10KSB for IRV INC filed on 7/14/00 4:44:00 PM
INVESTOR RELATIONS CONSULTING AGREEMENT
THIS CONSULTING AGREEMENT (the "Agreement") is made and entered into this 3rd day of February 2000, between Access1 Financial (the Consultant), whose principal place of business is 2224 Main Street, Santa Monica, CA 90405, and Southshore Corporation at 10750 Briarwood Ave., Englewood, CO 80112.

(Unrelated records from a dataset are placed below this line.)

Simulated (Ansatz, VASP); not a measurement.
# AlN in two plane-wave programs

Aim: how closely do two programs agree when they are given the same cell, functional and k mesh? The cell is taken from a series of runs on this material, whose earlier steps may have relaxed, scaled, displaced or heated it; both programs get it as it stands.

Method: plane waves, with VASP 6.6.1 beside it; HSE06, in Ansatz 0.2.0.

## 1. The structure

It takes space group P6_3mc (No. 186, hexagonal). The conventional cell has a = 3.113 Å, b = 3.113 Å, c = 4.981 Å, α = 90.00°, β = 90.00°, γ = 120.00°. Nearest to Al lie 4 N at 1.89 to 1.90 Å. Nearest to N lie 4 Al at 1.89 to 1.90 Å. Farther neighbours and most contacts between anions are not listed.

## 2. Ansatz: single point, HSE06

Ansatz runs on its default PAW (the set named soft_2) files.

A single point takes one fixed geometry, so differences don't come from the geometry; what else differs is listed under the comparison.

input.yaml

WHEREAS, the Consultant is willing and capable of providing on a "Best Efforts" basis, various consulting services. The Client desires to retain the Consultant as an Independent Contractor based upon the following terms and conditions. This includes financial public relations for and on behalf of the client in relation to interactions with broker-dealers, shareholders and member of the public. This may also include certain fund raising efforts as requested by Client of the Consultant. In consideration of the mutual promises and agreement hereinafter set forth, the receipt and sufficiency of this care hereby acknowledged, the parties herein agree as follows:
1. CONSULTING SERVICES. The Client hereby retains the Consultant as an independent consultant to the Client and the Consultant hereby accepts and agrees to such retention. This Agreement constitutes and embodies the entire understanding and agreement of the parties and supersedes and replaces all prior understandings, agreements and negotiations between the parties. The Consultant shall render to the Client such services of an advisory or consultative nature in order to act as the Investor Relations arm of The Client.
2. DISCLOSURE OF INFORMATION. The Consultant recognizes and acknowledges that it will have access to certain confidential information of the Client and its affiliates that are valuable and unique assets or property of the Client and its affiliates. The Consultant will not, during or after the term of this agreement, disclose, without the prior consent or authorization of the Client, any of such information to any person except to authorized representatives of the Consultant its affiliates for any reason or purpose whatsoever. The Client agrees that such authorization may be conditioned upon the disclosure being made pursuant to a secrecy agreement, protective order, rule, regulation or procedure under which the confidentiality of the information is maintained in the hands of the person to whom the information is to be disclosed or in compliance with the terms of a judicial order or administrative process. It is the intention of the parties that the Consultant will gather all publicly available information relating to the Client and confer with officers and directors of the Client in an effort to consolidate the information obtained in summary form for the dissemination to interested parties.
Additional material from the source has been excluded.